Dozens of vegetables can be eaten raw. Vegetables for salads, dips, sandwiches, and those juiced are eaten raw most frequently. Although some raw vegetables provide higher nutrients, if you have trouble digesting raw vegetables, stay with those that are cooked. Everyone should avoid eating raw beans, peas, sweet potatoes and other starchy vegetables.
Raw Salad Vegetables
The largest numbers of raw salad vegetables are consumed at lunch and dinner. Home lunch and dinner salads may be selected from raw vegetables like tomatoes, lettuces, cucumber and spring onions, whereas restaurant dinner and lunch salads include those vegetables, along with others such as alfalfa sprouts, bean sprouts, bell pepper, Bermuda onion (sweet red onion), broccoli flowerets, Swiss chard, chives, leeks, mushrooms, parsley and spring onions.
A good way to know what raw vegetables to add to your diet is to visit a soup and salad restaurant or a South America steakhouse. Both restaurant types are a raw vegetable lover's paradise. Soup and salad restaurants usually offer a larger selection of raw veggies than restaurants where the entrée is the main focus. Soup and salad restaurants may add radishes, shredded carrots and cabbage, spinach and zucchini to the traditional salad vegetable list.

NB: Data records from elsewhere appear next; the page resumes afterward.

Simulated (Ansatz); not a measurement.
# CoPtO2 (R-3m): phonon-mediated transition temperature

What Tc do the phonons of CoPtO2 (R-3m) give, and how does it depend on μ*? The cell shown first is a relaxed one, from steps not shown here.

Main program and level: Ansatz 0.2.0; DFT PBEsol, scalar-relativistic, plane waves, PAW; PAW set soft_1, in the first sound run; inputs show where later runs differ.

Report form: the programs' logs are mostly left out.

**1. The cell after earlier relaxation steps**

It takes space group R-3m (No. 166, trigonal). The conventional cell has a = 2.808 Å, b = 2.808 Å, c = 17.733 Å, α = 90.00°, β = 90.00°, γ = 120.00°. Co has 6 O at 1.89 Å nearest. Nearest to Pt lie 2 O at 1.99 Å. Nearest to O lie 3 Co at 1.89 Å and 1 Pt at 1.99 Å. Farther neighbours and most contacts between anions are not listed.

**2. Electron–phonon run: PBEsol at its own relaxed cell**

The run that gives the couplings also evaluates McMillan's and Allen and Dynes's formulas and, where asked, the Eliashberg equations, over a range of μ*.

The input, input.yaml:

The South America steakhouses that have sprang up across the U.S. in the past decade offer, in addition to all the customary raw vegetables, arrays of kohlrabi, pea shoots, radicchio, Salad Burnet (edible leaves that smell and taste like cucumber), rutabaga, scallions, shallots and mangetout, spread over large three and four-tiered tables.
Raw Vegetables and Dips
Today's party and snack tables have either eliminated the heaping bowls of crisps and other dipping chips or include trays of bite-sized raw vegetables alongside them. Broccoli, celery stalks, baby carrots, cauliflower, eggplant and zucchini stalks, red and yellow peppers, yellow squash and radishes are among those used to scoop up dips. Some dips themselves (guacamole, salsa, pico de gallo) are made of raw vegetables.
Raw Sandwich Vegetables
Many cooked meat sandwiches wouldn't hold up to a taste test without the addition of raw vegetables. Think of a hamburger without lettuce, onions and sliced tomatoes. Nothing wakes up a chilli dog like chopped onion, or can give a baked potato pizazz like chives. Coleslaw made from shredded cabbage or shredded broccoli stalks complements barbecue, fried chicken and fried seafood dinners. Alfalfa and bean sprouts add that needed crunch to chicken and tuna salad sandwiches.
Raw Vegetable Juices
Health juices and cocktails made from raw vegetable and fruit juices are becoming increasingly popular. Raw vegetable juice concoctions are not only made at home, but in juice bars that have sprouted up in grocery stores, shopping malls and other high-foot-traffic areas. Beets, beet greens, celery, celery root, chicory, watercress and dandelion greens are among some of the most popular juiced raw vegetables. Others include escarole, kale, parsnips, rhubarb, tomatoes, carrots and broccoli greens.